|Do you mind? This is a private conversation.|
Whenever someone sits down to read or watch a work of fiction, they are forming a pact with the author. Two, in fact. The first is what is commonly known as ‘suspension of disbelief’. That roughly translates as ‘I won’t question anything you tell me, as long as it makes sense in the context of the story. Time-travel, unicorns, a different end to a war, alien robots that look like chairs? No problem, just as long as you can convince me with your writing.
The second contract is similar to the first and equally unspoken. Ask for my time, dear author, and you better damn well deliver. Sign here in blood, please. I want to be so involved in your fictional world that I miss it, and think about it, days after The End. I want to feel the story, be swept along by the narrative and plot, and see the world through different eyes as a consequence. (Only for a day or so, mind. Any longer than that and we’d all start to worry.) I want believable characters, authentic dialogue, and a plot that surprises and satisfies… Oh, and did I mention originality? I don’t care that there are only seven plots – give me something new (and even if it’s a sequel, it needs to stand on its own literary feet).

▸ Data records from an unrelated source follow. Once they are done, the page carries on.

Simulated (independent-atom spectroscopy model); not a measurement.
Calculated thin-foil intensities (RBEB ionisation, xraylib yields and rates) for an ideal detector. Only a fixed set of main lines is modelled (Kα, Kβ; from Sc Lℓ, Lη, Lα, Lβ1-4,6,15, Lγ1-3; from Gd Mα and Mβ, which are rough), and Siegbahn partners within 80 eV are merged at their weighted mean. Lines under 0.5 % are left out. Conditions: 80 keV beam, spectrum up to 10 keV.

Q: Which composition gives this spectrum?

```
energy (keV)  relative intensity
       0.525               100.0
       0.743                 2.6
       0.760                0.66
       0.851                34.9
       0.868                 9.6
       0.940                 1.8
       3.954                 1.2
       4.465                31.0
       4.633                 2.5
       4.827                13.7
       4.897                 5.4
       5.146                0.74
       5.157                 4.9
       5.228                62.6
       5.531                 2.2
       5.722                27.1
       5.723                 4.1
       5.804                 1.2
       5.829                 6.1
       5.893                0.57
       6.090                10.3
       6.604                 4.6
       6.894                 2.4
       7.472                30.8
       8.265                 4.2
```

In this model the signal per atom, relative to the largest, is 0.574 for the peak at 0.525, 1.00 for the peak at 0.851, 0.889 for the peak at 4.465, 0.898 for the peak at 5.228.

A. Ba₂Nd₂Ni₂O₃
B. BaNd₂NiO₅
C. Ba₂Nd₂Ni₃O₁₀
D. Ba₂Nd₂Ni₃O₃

Recently, I watched a film on TV. Not a bad film actually, taken in isolation. However, it was such a breathtakingly blatant rip-off of a previous (and better) film that I’m amazed they weren’t sued for plagiarism or prosecuted for making counterfeit goods. I won’t name names, but I’ll just say it was a thriller, and let’s leave it at that.
So today’s questions are:
1. How do you ensure that you’re not blindly following someone else’s creative trail (unconsciously, of course)?
2. When does homage become plagiarism?